Then, Anneliese, whose aunt had moved to South Korea over the summer, grew alarmed when she heard news reports of a controlling North Korean leader. Her parents tried to assure her that South Korea was safe.

“We talked a lot about it. She would actually stay up late at night, asking, ‘How can there be families in the world who aren’t safe, and how can we help them?’” her mother, Nicole Morgan said. “She always assumed that everyone lives like we live here.”

Nicole Morgan said the family talked to teacher Christina Fox, who talked to school guidance specialist Meghan Borough. They agreed that the “best thing to do when you are concerned about something is to try to find a way to make a difference.”

We got so much more than we ever thought we would get. It just kind of started with a little tiny idea.

Meghan Borough, Glendover guidance specialist

Borough contacted Kentucky Refugee Ministries. Together with Anneliese, the school staff came up with the idea of collecting toiletries. Anneliese asked her classmates to help; she went home and made signs.

“She’s really taken a hold of this,” her mother said. “It definitely goes along with what we know of her already. She’s always been very empathetic and very compassionate.”

Borough said the drive lasted for a week in early December. “We filled up all of our boxes on the first day,” she said.

Kindergarten students brought soap, first-graders brought toothbrushes and toothpaste, second-graders brought shampoo, third-graders brought deodorant, fourth-graders donated laundry detergent, and fifth-graders brought quarters for doing laundry.

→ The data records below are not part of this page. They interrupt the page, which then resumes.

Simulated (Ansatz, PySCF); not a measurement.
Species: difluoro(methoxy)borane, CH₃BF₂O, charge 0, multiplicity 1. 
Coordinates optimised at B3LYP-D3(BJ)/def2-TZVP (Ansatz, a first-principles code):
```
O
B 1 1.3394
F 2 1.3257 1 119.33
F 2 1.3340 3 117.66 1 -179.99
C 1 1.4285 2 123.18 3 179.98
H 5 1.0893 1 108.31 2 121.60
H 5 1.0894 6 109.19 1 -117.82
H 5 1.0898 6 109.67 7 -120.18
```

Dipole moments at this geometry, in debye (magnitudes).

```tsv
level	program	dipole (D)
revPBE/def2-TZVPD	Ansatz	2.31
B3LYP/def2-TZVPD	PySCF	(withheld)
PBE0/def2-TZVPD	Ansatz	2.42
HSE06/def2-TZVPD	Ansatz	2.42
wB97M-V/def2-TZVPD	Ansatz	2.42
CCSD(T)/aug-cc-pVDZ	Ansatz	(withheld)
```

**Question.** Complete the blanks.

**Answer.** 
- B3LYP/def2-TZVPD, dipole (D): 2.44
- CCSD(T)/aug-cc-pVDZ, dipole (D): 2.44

“We were so overwhelmed by the generous response from the Glendover community,” said Borough. “We got so much more than we ever thought we would get. It just kind of started with a little tiny idea.”

The items filled a display case in the school foyer.

Kentucky Refugee Ministries volunteer coordinator Marlee Mirre said refugees currently are coming to Lexington from Nepal, Iraq and the Congo, and will use the donated items.

“We’re putting them together for refugees who are newly employed,” she said. “It’s going to benefit them tremendously.”

Nicole Morgan said the project had “made a huge difference” to her daughter as well. “She changed her whole perspective from being upset to thinking, ‘This is something we can do to actually help.’”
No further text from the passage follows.